In part 1 we looked at some basic ways of manipulating the Land Registry sales data to create some pieces of analysis.
One of the issues with using a more basic tool like Access is that it soon starts to get a bit flaky once the database size gets above 1GB, with the full Land Registry dataset coming in at 3.5GB you obviously need something else to process it in a single go (you could arguably take the multiple yearly files, process each one in a separate database then join the results by year into a single results database if you were that way inclined but that's obviously a fair amount of work).
Alteryx is an excellent (if not cheap) tool that can create process flows of your data import/processing/analysis and outputs, for the Land Registry data it was a case of importing the file in,
One feature that works well in Alteryx is the ability to run a process on a sample of the data, in this case rather than having to go through all the 21m+ records in the file you can your process on a sample, test the flow works as you'd expect before running on the whole file.

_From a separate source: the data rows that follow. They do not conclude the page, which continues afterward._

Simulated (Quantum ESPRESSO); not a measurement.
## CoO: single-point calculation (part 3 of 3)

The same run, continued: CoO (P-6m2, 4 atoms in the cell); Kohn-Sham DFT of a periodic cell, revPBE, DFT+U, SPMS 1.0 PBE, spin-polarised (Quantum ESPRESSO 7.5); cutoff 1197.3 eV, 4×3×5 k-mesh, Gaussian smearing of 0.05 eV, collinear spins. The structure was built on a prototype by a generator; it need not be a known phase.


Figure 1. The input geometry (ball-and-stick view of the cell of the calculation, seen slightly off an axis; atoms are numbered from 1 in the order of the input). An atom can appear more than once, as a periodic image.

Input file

Instead of code like you might see if using something like SQL or Base SAS, you have a graphical interface more similar to that in SAS Enterprise guide although the layout is much more user-friendly in Alteryx with modules/nodes relating to specific tasks easier to find.
One of the advantages of Alteryx over standard code is it can be easier for someone else to take over (although I know plenty of people who are still loyal to Base SAS and if they can't go through something line by line then they don't want to know).
The workflow above takes in the 21m sales records, creates some new fields (e.g., Postcode area, sales price to nearest thousand pounds etc) and then creates a number of aggregate tables (the main one being median sales price by year by postcode area).
This table is then matched to itself to get the previous years value (if there's an easier function for this let me know) to enable us to create a % change figure per year per postcode area which is then output for use in Tableau.
There's plenty you can do within Tableau in terms of calculated fields, sometimes it'll be best to do the work in processing (in this case Alteryx) although sometimes you'll want more dynamic calculations so would need to be done in Tableau or whatever presentation layer tool is being used.
The tableau side of things is relatively straightforward, after adding in the Geographic pack provided by The Information Lab, it's a fairly easy task to map % change by Postcode Area with each year being a separate page, which gives the video below:
This isn't meant to be some in-depth study of property prices, just a quick way of showing that it's fairly straightforward to get from data to insight. In later parts we'll be looking at other tools and other public sources of data.